The proposed merger of Newmont Mining Corp. and Goldcorp is closer to becoming a reality after Goldcorp shareholders approved Newmont’s $10 billion takeover offer.
The merger would be the largest ever in the gold sector and if Newmont shareholders approve the merger it will create the largest gold producer in the world with assets in the Americas, Africa and Australia. Newmont shareholders will vote on April 18 and, if approved, the deal is expected to close by June.
About 97 percent of Goldcorp’s outstanding shares that were voted at a special meeting were cast in favor of the deal, the company said in a statement. Newmont had offered 0.328 of its shares and 2 cents for each Goldcorp share.
“We appreciate Goldcorp shareholders’ vote of confidence, which moves us one step closer to creating the world’s leading gold business,” Newmont chief executive Gary Goldberg said in a statement.

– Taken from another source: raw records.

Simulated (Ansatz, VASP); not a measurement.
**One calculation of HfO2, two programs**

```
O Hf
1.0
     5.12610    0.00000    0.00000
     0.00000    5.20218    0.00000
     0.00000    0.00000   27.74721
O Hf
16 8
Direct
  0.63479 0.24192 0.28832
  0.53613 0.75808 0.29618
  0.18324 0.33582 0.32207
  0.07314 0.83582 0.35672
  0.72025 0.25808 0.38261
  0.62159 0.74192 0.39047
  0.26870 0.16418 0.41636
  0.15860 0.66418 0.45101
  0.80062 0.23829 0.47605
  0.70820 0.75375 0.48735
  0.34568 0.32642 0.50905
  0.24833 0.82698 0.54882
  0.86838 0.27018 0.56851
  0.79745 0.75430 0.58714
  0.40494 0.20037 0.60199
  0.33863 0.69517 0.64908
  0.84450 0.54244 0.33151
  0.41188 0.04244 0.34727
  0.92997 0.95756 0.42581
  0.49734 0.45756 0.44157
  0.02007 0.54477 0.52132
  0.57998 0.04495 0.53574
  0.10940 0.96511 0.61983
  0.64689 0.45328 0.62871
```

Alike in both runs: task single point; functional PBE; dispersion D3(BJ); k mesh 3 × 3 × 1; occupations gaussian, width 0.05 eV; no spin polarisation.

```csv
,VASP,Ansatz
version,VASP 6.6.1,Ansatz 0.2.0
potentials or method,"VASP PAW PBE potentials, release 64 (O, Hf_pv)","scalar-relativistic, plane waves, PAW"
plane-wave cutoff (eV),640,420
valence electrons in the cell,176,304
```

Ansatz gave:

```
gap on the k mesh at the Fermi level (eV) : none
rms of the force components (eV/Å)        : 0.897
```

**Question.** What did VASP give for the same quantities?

The new company, to be called Newmont Goldcorp, will overtake current market leader Barrick Gold Corp. in annual production, churning out 6 million to 7 million ounces of gold annually over the next 10 years, compared with Barrick’s forecast of 5.1 million to 5.6 million ounces for 2019, Retuers reported.
The $1 billion to $1.5 billion of assets the combined company is expected to shed, combined with mines Barrick plans to sell in the wake of its acquisition of Randgold Resources earlier this year, is expected by analysts to fuel further sector deals.
That is a change from the last several years, when miners focused on cutting costs instead and investors lost confidence in the industry after years of dilutive share issuances and pricey acquisitions.
The vote by Goldcorp shareholders comes after a tense start to the year for the gold industry, sparked by Barrick’s hostile bid for Newmont two months ago, a proposal that would have required the Goldcorp deal be scrapped.
While that was resolved through the creation of a joint venture of Barrick and Newmont’s Nevada assets, Newmont investors raised concerns about Goldcorp receiving too much of the benefits from the joint venture, which the company responded to with an 88-cent special dividend.